Anyway, I'm really not sure how to revitalize Calculus.
I'm saying there's a tension between that and the desire of must students to do as little as possible.
Sure. This tension exists for me, as a parent, as a teacher, as everything that's preventing me from curling up with a book in a patch of sunshine, and a cat in my lap.
What about introducing them to differential equations empirically? Numerical integrators like octave are free. Creating a base notebook for import and suggesting cases to explore would take work, but might pay off.
I don't love diff eq terribly much, but this sort of thing would make a fabulous first year seminar, where you are totally disengaged from a traditional list of topics to cover and can really explore a topic at the students' pace.
It's a metaphor. For my vagina.
I really am curious about 9 -- the post sounded as if you thought your current teaching methods were producing students who understood calculus better than most, but who were less skilled at learning math generally. Do you notice that your calc students seem weaker than students from other classes when they get into the upper level work? Or is this just a worry?
On revitalizing Calc... not that I know anything, but challenge problems? Give them some optional problems that should really stretch them, and tell them that a successful answer, presented for the class, will wipe out a missing homework or something like that?
How this thread reads in my brain:
"Math math math. Math math, math math math!"
"Teachy, teachy. Teachy teachy teachy -- teachy teachy -- teachy."
"Math! Math math math."
"Math math, teachy teachy."
[Pauly Shore]
"Teachy math, teachy math, teachy teachy math math."
re: 47
And further to this, if what you are doing is working well [which it sounds like it is], maybe that's the right way to go?

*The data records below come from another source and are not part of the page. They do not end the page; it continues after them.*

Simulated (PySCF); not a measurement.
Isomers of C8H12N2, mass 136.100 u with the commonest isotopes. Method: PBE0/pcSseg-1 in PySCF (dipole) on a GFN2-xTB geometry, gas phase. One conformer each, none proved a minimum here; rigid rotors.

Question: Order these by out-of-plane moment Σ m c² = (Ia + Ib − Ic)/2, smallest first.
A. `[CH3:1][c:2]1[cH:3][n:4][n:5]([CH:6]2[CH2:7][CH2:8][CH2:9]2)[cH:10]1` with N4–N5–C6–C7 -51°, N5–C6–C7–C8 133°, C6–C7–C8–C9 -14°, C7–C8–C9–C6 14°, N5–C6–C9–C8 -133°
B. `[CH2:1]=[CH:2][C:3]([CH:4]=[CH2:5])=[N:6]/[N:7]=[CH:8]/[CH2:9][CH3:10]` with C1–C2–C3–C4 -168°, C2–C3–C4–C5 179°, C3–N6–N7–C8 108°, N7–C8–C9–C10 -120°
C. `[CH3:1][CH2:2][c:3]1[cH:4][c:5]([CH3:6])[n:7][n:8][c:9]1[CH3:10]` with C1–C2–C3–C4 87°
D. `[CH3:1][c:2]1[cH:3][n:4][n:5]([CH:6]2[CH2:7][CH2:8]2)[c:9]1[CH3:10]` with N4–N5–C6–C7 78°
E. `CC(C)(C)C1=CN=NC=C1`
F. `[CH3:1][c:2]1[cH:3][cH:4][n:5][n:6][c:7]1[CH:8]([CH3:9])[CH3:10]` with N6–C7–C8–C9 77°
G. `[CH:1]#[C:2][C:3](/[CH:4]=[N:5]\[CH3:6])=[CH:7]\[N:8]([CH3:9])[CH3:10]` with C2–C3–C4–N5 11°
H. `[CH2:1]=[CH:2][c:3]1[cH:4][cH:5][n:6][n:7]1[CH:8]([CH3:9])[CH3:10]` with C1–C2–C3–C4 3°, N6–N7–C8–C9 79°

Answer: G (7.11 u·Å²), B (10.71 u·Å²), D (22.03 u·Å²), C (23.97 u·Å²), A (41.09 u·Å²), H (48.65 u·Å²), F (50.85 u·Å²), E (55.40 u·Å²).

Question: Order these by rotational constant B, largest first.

[I may be talking out of my arse here]
53: Some French dude made millions that way.
On further reflection, it appears that the man could play music, but not talk, out of his ass. I regret the error.
Is it possible for you to compare your students' grades in later math classes - or other classes where you think your brain-training should help - with students who took the same class from someone else?
Math Ed studies are notoriously indeterminate. Did my class weed out fewer students? What determines which students go on to take another math class? Etc.
I believe they've shown that students who take an IBL math class are more likely to take another math class, for what that's worth.
the post sounded as if you thought your current teaching methods were producing students who understood calculus better than most, but who were less skilled at learning math generally.
In reality, I'm vain enough to think my students accomplish both just fine. I'd say: fewer students get weeded out in my classes, and those borderline students leave my class with a decent understanding of the basics, and then crash and burn under a future teacher.
As a field, I think math teachers would be serving society better if we focused on developing students' ability to think/communicate/model things symbolically, and less on getting them to understand fixed traditional topics.
43.1,2 is how I taught myself most of the math I actually use, as opposed to all the rigorous stuff I learned in classes later. Teaching a computer how to do something goes a long way toward understanding what it means, and getting visual representations of what's happening in dynamics instead of just looking at equations also goes a long way.
Teaching a computer how to do something goes a long way toward understanding what it means
I had a stats professor who made is build a program to do regression analysis. It seemed to work.
I've taught some Moore method classes, and they've gone very well. But I've never done it in a normal college setting, so I don't know how well it transfers over.
One huge potential advantage is that most students (even the really good ones!) are really really really terrible at talking about math. The sentences don't make sense, they don't say what they actually mean, they're not clear. Teaching people how to make precise correct informative statements is much more important than any actual content in math (after arithmetic), and Moore method actually makes some progress in that direction.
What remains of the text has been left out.